Ryon Healy trade has domino effect

The A’s wasted no time making their first major move of the offseason, and it has a domino effect on how their 2018 lineup will take shape.

The trade of young slugger Ryon Healy to the Seattle Mariners on Wednesday paves the way for left fielder Khris Davis to start getting heavy at-bats as the designated hitter, the spot left vacant by Healy.

It also points to another move the A’s want to pull off — acquiring a right-handed hitting corner outfielder who presumably can eat up those defensive innings that Davis spends as the DH.

It’s a series of moves that isn’t all that surprising given the A’s roster makeup right now. Healy, who hit .282 with 38 homers in 221 games over his first two big league seasons, is capable of playing either first or third base. But Matt Olson and Matt Chapman secured those spots, respectively, with their solid showings as rookies last season.

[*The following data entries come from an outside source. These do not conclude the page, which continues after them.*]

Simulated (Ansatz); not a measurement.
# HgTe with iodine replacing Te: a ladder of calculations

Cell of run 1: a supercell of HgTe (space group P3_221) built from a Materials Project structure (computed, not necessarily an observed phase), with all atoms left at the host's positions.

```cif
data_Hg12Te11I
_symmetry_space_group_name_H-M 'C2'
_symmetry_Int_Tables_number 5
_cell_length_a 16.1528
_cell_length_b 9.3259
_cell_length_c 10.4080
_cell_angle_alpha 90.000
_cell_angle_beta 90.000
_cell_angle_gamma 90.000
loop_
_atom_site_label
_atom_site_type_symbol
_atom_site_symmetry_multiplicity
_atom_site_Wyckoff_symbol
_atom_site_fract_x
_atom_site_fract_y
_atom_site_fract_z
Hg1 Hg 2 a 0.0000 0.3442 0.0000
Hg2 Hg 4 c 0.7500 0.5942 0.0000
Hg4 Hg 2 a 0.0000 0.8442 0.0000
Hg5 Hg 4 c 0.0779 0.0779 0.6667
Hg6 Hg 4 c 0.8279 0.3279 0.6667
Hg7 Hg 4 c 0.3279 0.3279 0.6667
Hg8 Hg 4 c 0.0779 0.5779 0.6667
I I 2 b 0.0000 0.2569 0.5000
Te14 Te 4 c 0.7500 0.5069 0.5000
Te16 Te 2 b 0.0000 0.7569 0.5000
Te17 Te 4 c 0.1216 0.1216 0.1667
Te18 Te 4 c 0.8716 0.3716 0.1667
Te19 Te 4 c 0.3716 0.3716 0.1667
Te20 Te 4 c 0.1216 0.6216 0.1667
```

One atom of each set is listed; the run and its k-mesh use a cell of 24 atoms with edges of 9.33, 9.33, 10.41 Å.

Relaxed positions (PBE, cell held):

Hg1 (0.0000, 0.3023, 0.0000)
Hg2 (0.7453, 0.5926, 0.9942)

“We’ve obviously talked a lot since the end of the season about adding to the bullpen,” A’s general manager David Forst said on a conference call Wednesday night. “At the same time, with the emergence of Matt and Matt, on the corners, maybe Ryon needed to be somebody we might have to move ...”

It makes sense for Oakland to find a way to shift Davis from being the everyday left fielder while still keeping his 40-homer bat in the lineup. Opponents have routinely taken extra bases the past two seasons on Davis’ throwing arm, and whether they add a newcomer to play left or shift Joyce or someone else there, chances are they can benefit from better defense in left.

The A’s also feel they got an important chip back from Seattle to help bolster a bullpen that ranked 13th in the American League last season with a 4.57 ERA. They received right-hander Emilio Pagan (along with minor league shortstop Alexander Campos), and figure that the 26-year-old Pagan is someone the A’s have pegged to be an immediate contributor in their ‘pen.

A 10th round draft pick in 2013, Pagan made his big league debut in 2017 and posted a 3.22 ERA over 34 games spread over four stints with Seattle. He endured a rocky first couple of outings but, after being called up for good in the second half, eventually worked his way into a late-inning setup role. Pagan struck out 56 and walked just eight in 50 1/3 innings, numbers that surely popped out to Oakland’s front office.

He’ll likely be called upon in middle relief to help set the table for Chris Hatcher and closer Blake Treinen, as the bullpen currently looks.

Campos, just 17, spent this past season in the Dominican Summer League, and Forst said the A’s were eyeing Campos last summer when they eventually traded Yonder Alonso to the Mariners. Oakland wound up getting center fielder Boog Powell back in that deal.

Did the A’s rake in enough for Healy? As with all trades, it will take time to judge. But it’s fair to say that Healy’s departure will be felt in a clubhouse that is characterized by the emergence of many young position players, and he was a part of that group. In fact, when Healy was called up in July 2016 — knocking Danny Valencia out as the regular third baseman — he became the first of several promising position-player prospects to establish himself in Oakland’s lineup.

He rented a house in the East Bay and eventually took in Chapman, Olson and Chad Pinder as roommates. There’s a fiery side to Healy’s on-field personality that was a positive for the A’s, and watching him play Oakland as a member of an AL West rival will make for entertaining theatre.

Another storyline is how Davis takes to being a regular DH. Forst praised Davis’ approach to his game and doesn’t anticipate any problems, adding that the A’s still want to get Davis some time in the outfield.